The U.S. Supreme Court on Thursday ruled against race-conscious admissions practices at Harvard University and the University of North Carolina at Chapel Hill, shattering decades of legal precedent and upending the recruitment and enrollment landscape for years to come. 

In a 6-3 opinion written by Chief Justice John Roberts, the high court held that eliminating “racial discrimination means eliminating all of it” — that admissions processes at Harvard and UNC infringed on the 14th Amendment’s guarantee to equal protection under the law.

However, Roberts wrote that “nothing prohibits universities from considering an applicant’s discussion of how race affected the applicant’s life, so long as that discussion is concretely tied to a quality of character or unique ability that the particular applicant can contribute to the university.”

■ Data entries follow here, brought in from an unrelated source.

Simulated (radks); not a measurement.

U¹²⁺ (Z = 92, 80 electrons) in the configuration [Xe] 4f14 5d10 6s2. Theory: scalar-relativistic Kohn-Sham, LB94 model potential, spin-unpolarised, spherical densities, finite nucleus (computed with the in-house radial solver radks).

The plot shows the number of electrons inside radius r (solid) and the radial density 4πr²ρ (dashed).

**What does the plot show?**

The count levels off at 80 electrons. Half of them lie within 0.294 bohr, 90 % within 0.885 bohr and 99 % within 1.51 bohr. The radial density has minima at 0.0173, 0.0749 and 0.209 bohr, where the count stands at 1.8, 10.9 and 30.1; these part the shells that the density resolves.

Students for Fair Admissions, or SFFA, had sued Harvard and the UNC-Chapel Hill over the institutions’ race-conscious admissions policies.

The legal group argued UNC-Chapel Hill favored Black and Hispanic applicants, violating the 14th Amendment. Separately, the group alleged that Harvard discriminated against Asian American applicants in violation of federal law. 

Thursday’s Supreme Court decision will only affect a small segment of colleges, as most institutions accept a majority of applications. However, higher ed leaders have expressed concerns about the message it sends to historically marginalized students. 

Conservatives on the high court signaled their skepticism of race-conscious policies during oral arguments in October, questioning when they could wind down. The justices repeatedly referenced a majority opinion in a landmark 2003 admissions case, Grutter v. Bollinger, in which the Supreme Court preserved race-conscious practices at the University of Michigan.

In that opinion, former Justice Sandra Day O’Connor had predicted race-conscious policies would be unnecessary in 25 years. However, many scholars consider this an overly optimistic take on race in the country and have said it was not a hard deadline.

The Supreme Court last ruled on race-conscious policies in 2016. 

SFFA also brought that lawsuit, which was on behalf of Abigail Fisher, a White student who said the University of Texas at Austin had denied her admission because of her race. The justices narrowly upheld the university’s race-conscious admissions program in that case, Fisher v. University of Texas.

Justice Anthony Kennedy, who wrote the majority opinion in that case, backed previous rulings saying race-conscious admissions programs could be constitutional if they were narrowly tailored to account for the educational benefits of diversity. The decision shocked college access advocates at the time, given that Kennedy had dissented in the 2003 ruling in Grutter.